Sauvage is open all day, and there’s generally always an open barstool. The bar is also off to its own area on the side, so it feels semi-private and you won’t feel weird sitting down for a meal by yourself. We particularly like this move late night when you can grab a seat and eat a burger while you eavesdrop on people who are drunker than you are. It’s also casual enough that you can wear whatever you want, but also nice enough to impress someone. Although, in this case, that someone would probably just be yourself.
Let’s say it’s a Friday and your week was exhausting, but you still want to go out and eat at a restaurant, just to feel like you did something fun. Lllama Inn is perfect for that. This place is pretty much always busy (although not impossible to get into), and there’s a big wraparound bar in the middle. You can grab a seat there and eat some modern Peruvian food while you consider talking to the person seated next to you. Or if you just want to stare at your iPhone, you can do that too.
Motel Morris is not a huge restaurant, but there’s still a big bar in the middle with around twenty seats. On any given night, you’ll find a bunch of young professionals drinking rose there, and you should be able to find a seat for yourself. Plenty of people will also be eating at the bar. Although you should know that, as a rule of thumb, the less-healthy things here tend to be better. Try the burger or the steak tartare. Another plus is the fact that, with it’s dark blue and gold color scheme, this is one of the most attractive restaurants in Chelsea.
Ikinari doesn’t have chairs, but they do have very good, affordable steak. And if that’s a priority, you probably won’t mind standing while you eat it. This place is a Japanese chain, and the setup here is pretty unique. First, you approach the butcher and place your order (in terms of grams and type of steak), then you wait for your food at an assigned countertop area. Your steak will then be delivered, and you will eat it very quickly (because it’s that good). This really isn’t somewhere you bring a date or even anyone other than a very good friend, so you might as well just come alone. Conversation will only distract from your beef.
The last time we were at St. Anselm, there was a guy sitting next to us, alone, going to town on a giant steak, mashed potatoes, and red wine. If this sounds like something you would do, do it at St. Anselm. Dining solo is the only way to avoid the crazy waits here, and you can watch the action happening in the kitchen.
Fact: a burger is the ideal dining solo food. And The Brew Inn’s burger is particularly the kind that you’ll want to eat alone: it’s a massive, messy, two-layer creation that deserves to be enjoyed without fear of judgment. The place itself is also perfect for solo experiences - it’s a bar more than a restaurant, there’s always plenty of seating, there are usually sports on TV, and the staff is friendly.

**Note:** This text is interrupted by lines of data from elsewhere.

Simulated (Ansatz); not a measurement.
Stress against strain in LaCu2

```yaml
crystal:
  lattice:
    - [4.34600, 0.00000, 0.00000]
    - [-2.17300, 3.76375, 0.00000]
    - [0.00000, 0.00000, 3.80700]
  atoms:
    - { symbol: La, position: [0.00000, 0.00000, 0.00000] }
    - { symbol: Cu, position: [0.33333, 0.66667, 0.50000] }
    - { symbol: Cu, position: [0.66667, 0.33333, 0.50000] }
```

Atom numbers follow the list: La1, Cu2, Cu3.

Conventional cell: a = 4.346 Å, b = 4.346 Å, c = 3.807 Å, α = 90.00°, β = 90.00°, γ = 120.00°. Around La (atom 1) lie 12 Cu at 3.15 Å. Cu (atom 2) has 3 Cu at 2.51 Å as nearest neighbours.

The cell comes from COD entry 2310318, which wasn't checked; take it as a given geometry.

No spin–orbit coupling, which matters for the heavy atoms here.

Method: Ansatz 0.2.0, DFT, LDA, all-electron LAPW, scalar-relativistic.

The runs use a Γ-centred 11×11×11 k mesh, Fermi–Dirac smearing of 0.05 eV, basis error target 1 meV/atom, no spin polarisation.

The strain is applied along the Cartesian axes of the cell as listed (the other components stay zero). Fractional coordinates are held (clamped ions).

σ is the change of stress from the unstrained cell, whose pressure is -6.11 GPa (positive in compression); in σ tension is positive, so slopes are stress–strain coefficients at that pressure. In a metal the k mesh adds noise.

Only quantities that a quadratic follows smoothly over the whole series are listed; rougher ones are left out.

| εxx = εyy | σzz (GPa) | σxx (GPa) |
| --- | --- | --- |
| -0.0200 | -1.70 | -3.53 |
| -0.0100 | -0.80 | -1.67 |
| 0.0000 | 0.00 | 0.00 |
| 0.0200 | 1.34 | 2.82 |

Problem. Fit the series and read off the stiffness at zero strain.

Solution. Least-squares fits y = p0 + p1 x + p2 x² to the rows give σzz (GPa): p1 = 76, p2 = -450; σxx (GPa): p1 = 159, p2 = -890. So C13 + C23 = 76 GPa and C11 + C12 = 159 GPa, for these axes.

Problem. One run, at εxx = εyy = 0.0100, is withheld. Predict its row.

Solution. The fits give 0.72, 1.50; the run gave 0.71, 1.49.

Another A+ burger best enjoyed alone at the bar, if you haven’t tried Bar Sardine’s, your next plan-free night is the perfect excuse. The space is absolutely crammed, but the food is excellent - so be smarter than all the people trying to hear their dates and just come here on your own.
The bar takes up most of the real estate at La Contenta, and that’s where you want to be sitting for a solo Mexican meal at La Contenta, one of our favorite casual Lower East Side hangs. Between the expertly-made cocktails, great food (the guacamole, fish tacos, and crab enchiladas are must-orders), and awesome service - this is the kind of place that makes it very easy to want to become a regular.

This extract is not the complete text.